Screenshot: Rockstar Games

After months of rumors, speculation, leaks, and teasers, Rockstar finally released the remastered Grand Theft Auto: The Trilogy – Definitive Edition collection yesterday. It landed with a thud as players encountered and documented countless visual bugs, gameplay glitches, and odd changes to models and textures. Even viewed in a vacuum, this state of affairs is disappointing, especially considering the $60 price tag attached to the collection. But looking at the bigger picture, it gets even worse. These busted remasters seemingly led to the removal of a ton of classic GTA mods, and the original versions of GTA III, Vice City, and San Andreas. With that context added, it becomes a much more frustrating situation, and one which likely doesn’t have a happy ending.

Before Rockstar officially announced the GTA remasters, fans speculated about them for months due to random leakers and insiders on various forums hinting about their possible existence. Around this same time in the summer of 2021, Rockstar and Take-Two Interactive began targeting and removing mods that were related to the classic PS2 games, including popular mods like Vice Cry, which ported Vice City to the GTA V engine. The companies also sued the devs behind a project aiming to release the reverse-engineered source code for Vice City and GTA III, which would have allowed folks to more easily port and tweak these older games.

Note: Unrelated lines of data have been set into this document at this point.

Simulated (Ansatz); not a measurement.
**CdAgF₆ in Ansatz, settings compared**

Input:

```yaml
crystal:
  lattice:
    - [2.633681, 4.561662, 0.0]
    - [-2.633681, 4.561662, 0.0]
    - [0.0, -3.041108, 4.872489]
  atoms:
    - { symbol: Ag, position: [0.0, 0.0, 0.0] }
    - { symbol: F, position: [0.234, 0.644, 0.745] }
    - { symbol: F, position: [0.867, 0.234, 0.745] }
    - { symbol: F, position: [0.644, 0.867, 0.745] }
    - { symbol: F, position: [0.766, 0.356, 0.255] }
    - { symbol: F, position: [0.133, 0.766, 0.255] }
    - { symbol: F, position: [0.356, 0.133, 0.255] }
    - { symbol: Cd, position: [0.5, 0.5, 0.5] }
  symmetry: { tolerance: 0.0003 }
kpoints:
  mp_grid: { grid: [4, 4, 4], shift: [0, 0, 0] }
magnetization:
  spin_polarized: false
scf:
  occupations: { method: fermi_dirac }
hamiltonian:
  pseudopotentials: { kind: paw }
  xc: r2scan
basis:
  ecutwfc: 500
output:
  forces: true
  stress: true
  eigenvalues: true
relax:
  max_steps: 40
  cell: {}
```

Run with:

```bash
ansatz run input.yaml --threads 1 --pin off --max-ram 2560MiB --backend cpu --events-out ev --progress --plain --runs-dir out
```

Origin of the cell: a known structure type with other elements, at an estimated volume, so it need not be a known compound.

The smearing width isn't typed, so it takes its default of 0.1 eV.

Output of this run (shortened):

And because fans had already been speculating that GTA remasters were in the works, and all of these mods were related to those games—often improving them or making them easier to play—many connected the dots and concluded that Take-Two Interactive was clearing the runway ahead of its own official remakes. However, Take-Two and Rockstar have yet to confirm why any of the mods or fan projects were sent DMCA takedowns or lawsuits.

The reasons why didn’t matter to some modders, as many began removing old content or shutting down mods out of fear of legal threats and attacks from Take-Two. In September, shortly after Kotaku reported that Rockstar was indeed developing GTA remasters, the devs behind GTA Underground killed the mod after six years, citing increased “hostility towards the modding community” as well as “imminent danger to our mental and financial well-being.”

As you might expect, modders were furious with Rockstar and Take-Two for attacking mods and fan creators after years and years of letting them tinker with classic GTA games. Many expressed frustration that, after helping to keep games like GTA III playable and popular after 20 years, Rockstar didn’t reach out to modders to ask for help or support with the remasters, but instead lashed out using lawyers and legal notices. It rubbed many the wrong way.

On top of all of this, Rockstar also made the decision to remove the original GTA games from console and PC storefronts, with little warning and no assurance that these classics will ever return. So fans and the GTA community are left with these remasters and not much else. Considering the sorry state of these remasters, many are hoping that modders might once again save the day with free labor and passion. However, that might not happen either, after all the legal issues and takedowns over the past year.

Now, in the wake of the disastrous launch of the Definitive Edition Trilogy, many of the GTA modders I spoke to seemed mostly uninterested in the remakes, beyond sharing silly bugs and glitches on Twitter.

Popular GTA modder Silent, known for his wonderful patches that fix and improve the classic GTA games, told me that he doesn’t “care much” about the remakes, but was happy to see the backlash online. “I think it’s a good thing that it seems like Rockstar may finally be reaching the point where *a lot* of people are fed up with their actions.”

Ash_735, another popular GTA modder, expressed frustration over the whole situation, explaining to Kotaku that many modders and community members have always wished that Rockstar would behave more like Valve or Bethesda, supporting modders and their creations. If that had been the case, Ash reckons this whole situation would have gone down differently and involved a lot more happy fans and players. But sadly, that’s not the approach Rockstar took.

“Instead of recruiting people from this community, I guess something Take-Two and Rockstar see as beneath them, we’re instead dealing with abuse of DMCA and lawsuits,” said Ash.

“Things could’ve been different, things could’ve been more positive but in the end, it’s Rockstar’s and Take-Two’s choice to fight this community instead and sadly it will always be a back and forth, they want to push to make modifying game assets illegal, meanwhile we’ve already got people modding the Definitive Editions, we’ve got people with cracked copies of the game enjoying it whilst actual buyers are being punished by Rockstar’s own launcher.”

Silent has publicly tweeted that folks shouldn’t expect him or most other popular modders to step in to fix Rockstar’s remasters.

“People generally have better things to do than do unpaid work for others that won’t be acknowledged nor appreciated,” tweeted Silent.

As players continue to share videos and screenshots of terrible-looking weather effects, missing fog, annoying bugs, broken textures, and more, it’s obvious someone will need to fix these remasters. And due to Rockstar and Take-Two’s continued fight against modders and fan devs, unlike before, the community most likely won’t be coming to improve these games anytime soon.